I am Only as Good as What I Can Teach


I am only as good as what I can teach as the title says, but that is not completely true. I can do quite a few things that I cannot teach, but in order to consider myself good, I have to be able to teach it. Good in this case is the ability to do a job or task so well that I can break something down to its component parts. This allows me to better deal with one-off situations, and generally be more flexible and adaptive.

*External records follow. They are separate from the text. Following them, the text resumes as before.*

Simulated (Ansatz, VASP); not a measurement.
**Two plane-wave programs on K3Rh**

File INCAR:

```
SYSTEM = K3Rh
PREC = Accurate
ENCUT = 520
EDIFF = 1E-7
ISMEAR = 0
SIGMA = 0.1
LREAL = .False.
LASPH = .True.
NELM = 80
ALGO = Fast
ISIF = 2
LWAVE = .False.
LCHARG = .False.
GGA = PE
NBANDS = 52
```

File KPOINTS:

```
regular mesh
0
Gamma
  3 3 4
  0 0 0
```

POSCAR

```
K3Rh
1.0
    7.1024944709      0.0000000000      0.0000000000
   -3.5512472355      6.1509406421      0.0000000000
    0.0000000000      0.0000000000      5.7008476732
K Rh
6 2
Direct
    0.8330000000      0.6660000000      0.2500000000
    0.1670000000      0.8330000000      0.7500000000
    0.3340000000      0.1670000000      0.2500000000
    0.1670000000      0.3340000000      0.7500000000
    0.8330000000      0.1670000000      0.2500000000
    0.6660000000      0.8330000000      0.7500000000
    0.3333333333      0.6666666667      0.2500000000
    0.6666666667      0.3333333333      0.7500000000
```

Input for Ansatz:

Why does any of that matter? It is my strategy to git gud at something. When I force myself to teach I have to break a job or task down into its finer parts as stated above. As I do that, I start to get an idea of exactly how much I don’t know. Just like with any sport or activity, beginners don’t know enough about a situation to be able to tell what makes something good or not, and usually misattribute the wrong skill as the reason for others being better. Maybe it is the right skill they are picking up on, but the differences in being good are too subtle for a newbie to see. I am the same way, but now as I start something new, I always expect to find new things that are important to being better. No matter how long I have been doing something.

Let's use boxing as an analogy. When two boxers are going at it, a lot of attention is paid to how fast someone's fists are, how hard they hit, or how tough their chin is. What some people don’t pay attention to is the footwork. Foot work is very specific in its timing. A boxer always wants to be balanced while moving and dodging, but they also want to keep their feet planted in order to maximize power. In this case, planted feet doesn’t mean standing flat footed, but ensuring that when the boxer hits someone hard all the momentum from the punch continues through the opponent. If their feet aren't solidly touching the ground in the right way, they lose power. Boxers also need good footwork to get inside on their opponents. Mike Tyson was a shorter heavyweight that couldn’t compete with reach, but his feet could get him close enough to someone before they could react and by then it would be too late for his poor opponent. 

When I transitioned to CEO it was hard. Not always because the tasks I had to do were hard, but because I didn’t know what was urgent, and what was not. This caused me to spend lots of time on minor things and not enough time on major issues, and eventually led to me being burned out. When I got burned out, I broke almost all my good habits as I have stated in earlier blogs. The ones that came back quickest were 100% habits I could teach. I knew how to build someone else up, so I could apply that to myself. Because when you can teach something, you can repeat something. That is why I have to be able to teach something before I consider myself good at it, and a big reason I started this blog.